“This is the story of a woman who is loved.”
Those are the words black British director Amma Asante used to describe her marvelous sophomore feature Belle at the Athena Film Festival this past weekend, and they had a palpable emotional impact when Asante uttered them at the film’s post-screening Q&A.
That’s because it’s still all-too-maddeningly rare to see a gentle romance about the loveliness or adorableness or winsome sweetness of black women. Asante’s intention to make exactly that — her version of Jane Austen, based on the life of Dido Elizabeth Belle, an 18th-century half-African, half-British historical noblewoman — feels radical, even though the film is in many ways a comfortably familiar period piece primarily concerned with courtship and marriage.

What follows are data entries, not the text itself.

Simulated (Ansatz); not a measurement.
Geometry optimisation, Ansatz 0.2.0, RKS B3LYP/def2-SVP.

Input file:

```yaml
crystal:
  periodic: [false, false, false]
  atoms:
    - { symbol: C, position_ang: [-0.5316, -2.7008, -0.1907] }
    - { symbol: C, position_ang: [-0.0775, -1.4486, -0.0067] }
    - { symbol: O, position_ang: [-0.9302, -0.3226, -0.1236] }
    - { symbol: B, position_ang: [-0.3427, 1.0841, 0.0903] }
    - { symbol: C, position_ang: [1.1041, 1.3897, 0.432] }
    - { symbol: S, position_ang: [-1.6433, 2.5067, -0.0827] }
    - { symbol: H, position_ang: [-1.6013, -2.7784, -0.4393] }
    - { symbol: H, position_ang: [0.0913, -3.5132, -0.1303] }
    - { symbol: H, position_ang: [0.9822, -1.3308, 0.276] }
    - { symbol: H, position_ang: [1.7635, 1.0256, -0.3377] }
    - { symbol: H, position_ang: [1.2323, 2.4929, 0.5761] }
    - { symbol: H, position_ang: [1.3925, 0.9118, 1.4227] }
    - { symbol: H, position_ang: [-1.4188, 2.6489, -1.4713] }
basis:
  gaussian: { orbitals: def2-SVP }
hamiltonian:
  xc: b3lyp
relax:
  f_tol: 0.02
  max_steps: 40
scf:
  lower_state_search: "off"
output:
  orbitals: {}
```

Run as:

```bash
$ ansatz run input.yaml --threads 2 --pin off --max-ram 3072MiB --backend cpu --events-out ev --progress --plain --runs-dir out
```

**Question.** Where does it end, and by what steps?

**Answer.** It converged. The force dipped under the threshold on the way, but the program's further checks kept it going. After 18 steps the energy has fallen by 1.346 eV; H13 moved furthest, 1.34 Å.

Last year saw a flurry of high-profile films with (male) black protagonists (12 Years a Slave, Mandela, Fruitvale Station, The Butler, and 42), and the wonderful thing about Asante’s carefully constructed film is that it’s not a story grounded in black suffering. Living in a pre-abolition Britain, Dido, played with grace and passion by Gugu Mbatha-Raw, is certainly no stranger to racism.
But, as Asante explained, her film tells a story about Dido “teaching people how to love her” — to let themselves be won over by her charms and wit despite their knee-jerk prejudices. Rounded out by critiques of sexism and classism, Belle is a quietly ambitious project that’s already put Asante on an ascendant path in Hollywood.
If you missed its NY premiere at Athena, Belle will be released on May 2.